AMD: Speculation, Rumors, and Discussion (Archive)

Status
Not open for further replies.
And here I am, under the impression that at least this forum would be a bit beyond simple repitition of marketing terms. :|
edit: referring to a couple of posts a page or so further back
 
It was never their intention to cede anything. I don't think any company would ever do that in any market, cede a market segment if at all possible. Yeah timelines can sift a little bit so there will be times where the others can take advantage. Just like what Geeforcer pointed out, the 2xx line for nV, it was a case of stretching a particular architecture for too long and giving the chance for its competition to catch up. I don't think nV will let something like that happen if at all possible. If it happens then they screwed up somewhere.

If a company has a certain advantage, its up to them not to further that advantage, if they don't they are doing something wrong on their end or they took the wrong direction to begin with and are trying to fix it.

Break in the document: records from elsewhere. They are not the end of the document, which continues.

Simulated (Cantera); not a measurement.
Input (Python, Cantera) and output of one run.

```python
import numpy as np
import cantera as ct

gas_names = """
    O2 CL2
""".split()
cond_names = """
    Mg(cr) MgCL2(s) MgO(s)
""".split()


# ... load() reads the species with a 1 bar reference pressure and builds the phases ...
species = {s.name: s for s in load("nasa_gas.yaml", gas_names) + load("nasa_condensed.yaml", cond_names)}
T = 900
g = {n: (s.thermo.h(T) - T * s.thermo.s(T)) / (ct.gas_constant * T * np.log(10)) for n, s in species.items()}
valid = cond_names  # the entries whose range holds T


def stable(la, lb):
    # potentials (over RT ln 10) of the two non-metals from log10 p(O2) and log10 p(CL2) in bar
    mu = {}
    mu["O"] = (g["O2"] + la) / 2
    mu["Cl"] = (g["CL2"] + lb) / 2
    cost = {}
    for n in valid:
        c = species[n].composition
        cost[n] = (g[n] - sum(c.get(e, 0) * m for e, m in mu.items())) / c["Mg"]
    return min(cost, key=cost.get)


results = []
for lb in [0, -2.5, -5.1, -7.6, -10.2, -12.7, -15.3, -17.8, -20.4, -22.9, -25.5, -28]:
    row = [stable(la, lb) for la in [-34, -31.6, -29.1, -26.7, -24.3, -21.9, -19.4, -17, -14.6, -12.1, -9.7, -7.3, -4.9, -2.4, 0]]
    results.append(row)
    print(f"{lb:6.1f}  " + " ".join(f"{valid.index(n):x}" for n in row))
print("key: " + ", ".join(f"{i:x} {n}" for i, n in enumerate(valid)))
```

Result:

Well I said temporarily. As an aside, companies reposition themselves all the time, of the innumerable examples a few that come to mind are that, in the last decade, AMD went fabless, sold their mobile handset division, and quit the dense microserver business. Anyway, the upshot of my post was simply that AMD does not appear to be competing with GP104 until Vega; hence, temporarily ceding the high end. The reason I used the language I did is because it's rather unusual for a GPU company to intentionally position themselves as cheap and cheerful, which is how I read Taylor's statement. He basically said, "Pascal is caviar for fancy men, come on by the AMD buffet and get yourself a chicken fried Polaris." Now maybe that's just what you say when your big chips aren't done yet, but typical GPU vendor PR is, "ours is the best, if not now then very soon."
 
Now maybe that's just what you say when your big chips aren't done yet, but typical GPU vendor PR is, "ours is the best, if not now then very soon."
How well would that work, e.g. when I told you that GP20x is due for Q1 2017 (fictive example!)?
Correct, the sales of the GP10x series would drop dead, even if the second revision wasn't expected to be much of an improvement in actual performance.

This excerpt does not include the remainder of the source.